Re: Spread checkpoint sync

From: Greg Smith <greg(at)2ndquadrant(dot)com>
To: Robert Haas <robertmhaas(at)gmail(dot)com>
Cc: pgsql-hackers(at)postgresql(dot)org
Subject: Re: Spread checkpoint sync
Date: 2011-01-16 07:28:58
Message-ID: 4D329E3A.2030803@2ndquadrant.com
Views: Raw Message | Whole Thread | Download mbox | Resend email
Thread:
Lists: pgsql-hackers

Robert Haas wrote:
> What is the basis for thinking that the sync should get the same
> amount of time as the writes? That seems pretty arbitrary. Right
> now, you're allowing 3 seconds per fsync, which could be a lot more or
> a lot less than 40% of the total checkpoint time...

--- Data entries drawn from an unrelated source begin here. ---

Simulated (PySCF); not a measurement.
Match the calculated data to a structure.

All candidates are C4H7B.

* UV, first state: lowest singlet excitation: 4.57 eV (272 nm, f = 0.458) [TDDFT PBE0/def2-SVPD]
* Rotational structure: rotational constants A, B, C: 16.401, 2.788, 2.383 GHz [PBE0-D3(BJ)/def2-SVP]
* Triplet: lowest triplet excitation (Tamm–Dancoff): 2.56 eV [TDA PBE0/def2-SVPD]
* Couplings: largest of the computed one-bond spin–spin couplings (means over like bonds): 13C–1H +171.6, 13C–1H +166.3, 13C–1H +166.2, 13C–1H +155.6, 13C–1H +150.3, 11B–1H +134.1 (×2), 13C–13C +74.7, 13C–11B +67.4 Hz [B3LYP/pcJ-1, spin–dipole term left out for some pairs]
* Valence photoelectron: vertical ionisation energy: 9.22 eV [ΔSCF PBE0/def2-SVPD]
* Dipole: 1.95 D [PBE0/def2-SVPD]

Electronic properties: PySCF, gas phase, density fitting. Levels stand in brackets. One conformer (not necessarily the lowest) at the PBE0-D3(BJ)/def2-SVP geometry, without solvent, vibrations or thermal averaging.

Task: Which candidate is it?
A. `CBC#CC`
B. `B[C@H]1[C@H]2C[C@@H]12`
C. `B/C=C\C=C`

Just that it's where I ended up at when fighting with this for a month
on the system I've seen the most problems at. The 3 second number was
reversed from a computation that said "aim for an internal of X minutes;
we have Y relations on average involved in the checkpoint". The
direction my latest patch is strugling to go is computing a reasonable
time automatically in the same way--count the relations, do a time
estimate, add enough delay so the sync calls should be spread linearly
over the given time range.

> the checkpoint activity is always going to be spikey if it does
> anything at all, so spacing it out *more* isn't obviously useful.
>

One of the components to the write queue is some notion that writes that
have been waiting longest should eventually be flushed out. Linux has
this number called dirty_expire_centiseconds which suggests it enforces
just that, set to a default of 30 seconds. This is why some 5-minute
interval checkpoints with default parameters, effectively spreading the
checkpoint over 2.5 minutes, can work under the current design.
Anything you wrote at T+0 to T+2:00 *should* have been written out
already when you reach T+2:30 and sync. Unfortunately, when the system
gets busy, there is this "congestion control" logic that basically
throws out any guarantee of writes starting shortly after the expiration
time.

It turns out that the only thing that really works are the tunables that
block new writes from happening once the queue is full, but they can't
be set low enough to work well in earlier kernels when combined with
lots of RAM. Using the terminology of
http://www.mjmwired.net/kernel/Documentation/sysctl/vm.txt at some point
you hit a point where "a process generating disk writes will itself
start writeback." This is anologous to the PostgreSQL situation where
backends do their own fsync calls. The kernel will eventually move to
where those trying to write new data are instead recruited into being
additional sources of write flushing. That's the part you just can't
make aggressive enough on older kernels; dirty writers can always win.
Ideally, the system never digs itself into a hole larger than you can
afford to wait to write out. It's a transacton speed vs. latency thing
though, and the older kernels just don't consider the latency side well
enough.

There is new mechanism in the latest kernels to control this much
better: dirty_bytes and dirty_background_bytes are the tunables. I
haven't had a chance to test yet. As mentioned upthread, some of the
bleding edge kernels that have this feature available in are showing
such large general performance regressions in our tests, compared to the
boring old RHEL5 kernel, that whether this feature works or not is
irrelevant. I haven't tracked down which new kernel distributions work
well performance-wise and which don't yet for PostgreSQL.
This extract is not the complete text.